While I've been out of the classroom for a few years, I'm still far more comfortable with my ability to build relationships and engage students in content when I'm in person rather than trying to do so digitally (whether synchronous or asynchronous). Knowing this helps me prepare for a few different scenarios, the most intense of which I'll try to explain in this post. I'm aware that being a high school teacher affords me privileges that elementary does not have. I'm aware that my location affords me privileges that more rural areas do not have.

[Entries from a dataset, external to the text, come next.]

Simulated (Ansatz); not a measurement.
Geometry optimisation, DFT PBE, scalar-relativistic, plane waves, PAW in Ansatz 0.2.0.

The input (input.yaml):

Assuming that we begin on a completely digital platform (remote 100%), I have started to build out all of my content into modules on our new Learning Management System, Canvas. Sure, why not learn a new LMS while also learning differently?! I'm up for it, to be honest. Why not? In terms of pacing and content, I am hopeful that I can run it like an online college course. Lectures and in-class activities will be kept to a minimum, and a lot of the energy will be put into the forum. The online college courses I took (now, keep in mind that I was paying for them, so I recognize there will be a slight difference in motivation) were weak on community-building and strong on relationship-building. Right now, I need to realize this.
Here's our tentative schedule, which I appreciate our district sharing with more than a month to plan for it.
The thing I've been talking to my teams about is the desire to reduce the number of variables. The reason why is because as much as I like taking risks, they need to be calculated risks. With fewer variables, the risks can be more guided. I'll be using Mathematics Vision Project (Integrated 1 and Integrated 2) to guide the flow of concepts, Desmos Activity Builder to elicit a lot of the student responses, and Canvas to host it all.
(Nearly) every lesson will:
- start with a wellness check or relationship-building prompt (probably a version of Sara's name tents)
- engage in a brief warm-up (I'm a big fan of Would You Rather Math, ya know)
- lean on a "blue sheet" thanks to the idea from Sara Ven Der Werf. We won't want to reteach content from previous grades, so we will be providing a support sheet that offers the foundational material that students may need for the module.
- allow students to engage with a mathematical prompt (guided by the Mathematics Vision Project content)
- build in as much time for students to talk to each other as possible
- lower academic expectations (can I say that? I think I can. After all, this is not normal!)
- maintain professional expectations (because yeah, we still have those)
- end with an exit ticket to help me prepare for the next day
- follow up with a mathematician from this list (thanks, Annie!)
- be accompanied by practice problems, solutions, and a video to explain some of them
This sounds like a lot. Maybe I'll just go on a 300-day deep sea fishing trip instead...
What are you planning for? Any ideas to share?